My mother laughed heartily, as we all looked at her, wondering why she was so full of mirth. “It’s funny!” she insisted. It’s not something we think about a lot, so I figured that she was just taken aback by the truth of my statement, and so I repeated, “Well, it’s true: all words are made up words.”
It’s interesting to think about the birth of language, because at some point, somebody had to string grunted syllables together to take the meaning of complex concepts. I’m sure it wasn’t decided in a committee, nobody sat around comparing notes, and there wasn’t an appointed Word Decider.

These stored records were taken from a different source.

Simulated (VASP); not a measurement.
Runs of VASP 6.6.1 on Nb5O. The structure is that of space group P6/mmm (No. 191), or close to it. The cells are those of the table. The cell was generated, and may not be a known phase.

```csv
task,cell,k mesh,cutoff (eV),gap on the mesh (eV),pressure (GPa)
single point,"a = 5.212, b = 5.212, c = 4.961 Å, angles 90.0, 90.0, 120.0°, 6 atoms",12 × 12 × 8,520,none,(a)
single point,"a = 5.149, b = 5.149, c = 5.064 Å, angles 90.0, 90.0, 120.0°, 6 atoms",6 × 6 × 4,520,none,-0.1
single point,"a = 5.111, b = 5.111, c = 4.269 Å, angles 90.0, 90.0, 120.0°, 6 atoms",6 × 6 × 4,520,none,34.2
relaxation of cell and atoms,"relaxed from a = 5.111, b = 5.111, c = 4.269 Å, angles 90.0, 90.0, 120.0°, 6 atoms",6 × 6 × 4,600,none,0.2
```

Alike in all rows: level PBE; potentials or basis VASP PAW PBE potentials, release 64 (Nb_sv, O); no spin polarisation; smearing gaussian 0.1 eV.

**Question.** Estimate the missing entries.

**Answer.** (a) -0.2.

Language began the way it meant to go on: as something malleable. Words don’t mean the same things that they did one hundred, fifty, or even twenty years ago. New inventions have been dreamed up, new ways to interact with other people have become available, and we want to talk about them. Usually, instead of thinking of a brand new way to express our brand new ideas, we borrow and steal from other words, or mash a couple of different ones together.
I’ve always enjoyed portmanteaus, or the putting together of existing words to make a new word or phrase, and I am a fan of books or programs that use them frequently. It’s why I giggle at things like Strong Bad emails, and admire the genius that The Brothers Chaps have for portmanteaus. “Barbzerdry” (barber wizardry), “keyswordtar” (keytar is already a portmanteau of “keyboard” and “guitar,” “keyswordtar” just adds a sword), and “Decemberween” are a few of their best.
Another thing I love is authors who play with sounds and make up words from there. That’s one of the many reasons I love Dr. Seuss so much. I’m sure the world could do without words like “yopp,” “quimney,” and “fiffer-feffer-feff,” but one “Seussword” (I just made that one up just now) that we’ve come to love and use every day is “nerd,” which first appeared in his book If I Ran the Zoo. A “nerd” was originally an animal from a place called Ka-Troo, but became synonymus with the words “drip” and “square” when Newsweek used it that way in 1951. We don’t use those two words like that anymore, but “nerd” is hanging in there, even though the definition has changed enough for those of us who identify as one to be proud of it.
It would be very interesting to study the impact that William Shakespeare’s work has had on the English language. I would hate to see the state of the language without it.
I make up my own words (most often, influenced by these geniuses). My daughter will occaionally have a diaper that’s “stinktastic!” Or I’ll take a kleenex to a tiny nose that’s a bit “pffarglley” (you’ve got to pronounce the first two letters). And I’m not sure anyone can remember which of the nicknames I came up with went with which of my brothers: “Ootsnog” and “Snargblig.”
Words are funny. And, what’s funnier, to some people, is remembering the fact that they’re all made up.